In the first official team release involving the 30-year-old Tasmanian, do you really think he would have made such a bold statement without first consulting team management?

Unless van Garderen finishes first or second in this year's Vuelta a España, which, I think you'll agree, is a rather long shot, the BMC Racing Team strategy at next year's Tour is, as far as one can tell, dual-pronged.

"In this modern-day milieu of marginal gains, seven riders having to look after two leaders - against the one for all, all for one, strategy adopted by Froome, Nairo Quintana, Alberto Contador, Vincenzo Nibali, and, for the past two seasons, van Garderen, too - sounds like a tall proposition, particularly in the perenially fraught opening week of La Grande Boucle."

Last weekend, when the announcement came that Porte would join the team, Jim Ochowicz, the team's president and general manager, also provided a tacit clue, apart from the obvious "he gives us extra muscle and a wealth of experience" blah: "It also gives us the chance to separate and/or unite our strategies and goals as we see fit throughout the season."

So then, will it be Tejay and Richie or Richie and Tejay?

van Garderen's surprise exit at this year's Tour, just five days from Paris while lying third overall, has certainly tipped the balance in the Tasmanian's favour - but only so far as to warrant a co-leadership role next July.

The fact remains that Porte is still an unknown quantity when it comes to Grand Tour leadership. He has all the attributes to win a Grand Tour, that much we already know; the question marks revolve around his qualities as a leader and regularity of performance over 21 stages. "Where does he need to improve? Probably in consistency," this year's Tour champion said of Porte. "To be able to look at a three-week race (you need) to roll with the bad days as well as the good days."

His debut Grand Tour remains his best overall result in a three-week race: seventh overall and best young rider at the 2010 Giro d'Italia. By the time July of 2016 comes around, that statistic, noteworthy as it is, will be more than six years old.

Aside from this year's Giro, which he abandoned on the sixteenth leg, citing a leg injury from a crash four days previous, Porte has ridden seven other Grand Tours at the service of others. He has been a vital cog in the success of those who he's ridden for - Froome, Bradley Wiggins, Alberto Contador - and in so doing, he's not only ridden with the best, but learned from the best.

Does that mean that he, too, can one day be the best?

Well, that's what we are, and he is, about to find out...

Still, I'm not convinced a two-pronged approach will work.

In this modern-day milieu of marginal gains, seven riders having to look after two leaders - against the one for all, all for one, strategy adopted by Froome, Nairo Quintana, Alberto Contador, Vincenzo Nibali, and, for the past two seasons, van Garderen, too - sounds like a tall proposition, particularly in the perenially fraught opening week of La Grande Boucle.

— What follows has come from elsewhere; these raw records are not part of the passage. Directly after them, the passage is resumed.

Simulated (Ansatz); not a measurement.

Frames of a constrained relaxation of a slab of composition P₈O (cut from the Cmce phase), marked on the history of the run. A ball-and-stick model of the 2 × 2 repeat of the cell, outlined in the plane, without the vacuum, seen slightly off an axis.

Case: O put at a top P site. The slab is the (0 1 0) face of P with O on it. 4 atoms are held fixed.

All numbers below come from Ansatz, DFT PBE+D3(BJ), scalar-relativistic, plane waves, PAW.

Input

Remember, van Garderen was granted outright leadership in part because he and Cadel Evans didn't gel. Okay, it was nothing like Bernard Hinault and Greg LeMond at the 1986 Tour or Contador and Lance Armstrong in 2009, and the 2011 Tour winner's demise as a bona fide contender helped seal the deal for Tejay - but it wasn't the only reason.

And if you thought Movistar was hedging its bets, then you weren't watching this past July: Alejandro Valverde quashed any doubts about his ability to play second fiddle; for me, he was the domestique de luxe of the 2015 Tour, and was largely responsible for Quintana getting so close, and almost toppling, Froome, the eventual winner. I still believe they could have won the race on the day to La Toussuire, when Eusebio Unzué's boys had Sky on the ropes.

Nevertheless, as long as the Kenyan-born Brit remains at Team Sky, barring misfortune, Porte was never going to have the chance to be a leader at Le Grand Shindig, and judging from that initial quote, that's exactly what he wants.

Assuming he and van Garderen arrive in Normandy fighting fit on July 2 next year, the road will largely determine who will lead BMC Racing in the decisive third week.

I just wonder, in the face of such fierce opposition, whether two heads are better than one.